Yahoo has stressed that it didn’t reveal any personal information. "We are rigorous defenders of our users’ privacy," Yahoo spokeswoman Mary Osako said last night. "In our opinion, this is not a privacy issue."
The Google court papers show that the US Government originally asked for a list of all requests entered into Google’s search engine between June 1 and July 31 last year. When Google argued, the request was whittled down to a week's worth of search terms - a breakdown that could nonetheless span tens of millions of queries. In addition, the White House has asked for one million randomly selected Web addresses from various Google databases.
Every other search engine company served similar subpoenas by the Bush administration has complied so far, according to the court documents.
The co-operating search engines were not identified. Microsoft's MSN, the third-most used search engine, has declined to say whether it received a subpoena. "MSN works closely with law enforcement officials worldwide to assist them when requested," the company said in a statement.
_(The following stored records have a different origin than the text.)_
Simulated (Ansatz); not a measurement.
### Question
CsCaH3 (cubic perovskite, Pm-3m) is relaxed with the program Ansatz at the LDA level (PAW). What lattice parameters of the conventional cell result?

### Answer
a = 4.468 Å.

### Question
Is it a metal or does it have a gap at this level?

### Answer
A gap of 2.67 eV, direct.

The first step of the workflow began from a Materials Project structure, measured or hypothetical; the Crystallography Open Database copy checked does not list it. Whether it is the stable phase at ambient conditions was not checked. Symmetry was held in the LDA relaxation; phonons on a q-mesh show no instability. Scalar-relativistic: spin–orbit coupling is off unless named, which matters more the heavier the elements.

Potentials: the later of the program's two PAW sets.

The US Government says that it is not seeking any data that would allow it to identify which individual made which search request.
Experts say nonetheless that the subpoena raises serious privacy concerns, especially after recent revelations that the White House authorised civilian phone-taps after the September 11 attacks without obtaining court approval.
Beth Givens, director of the Privacy Rights Clearinghouse charity in California, called the subpoenas "the first shoe dropping" that online privacy advocates had long feared.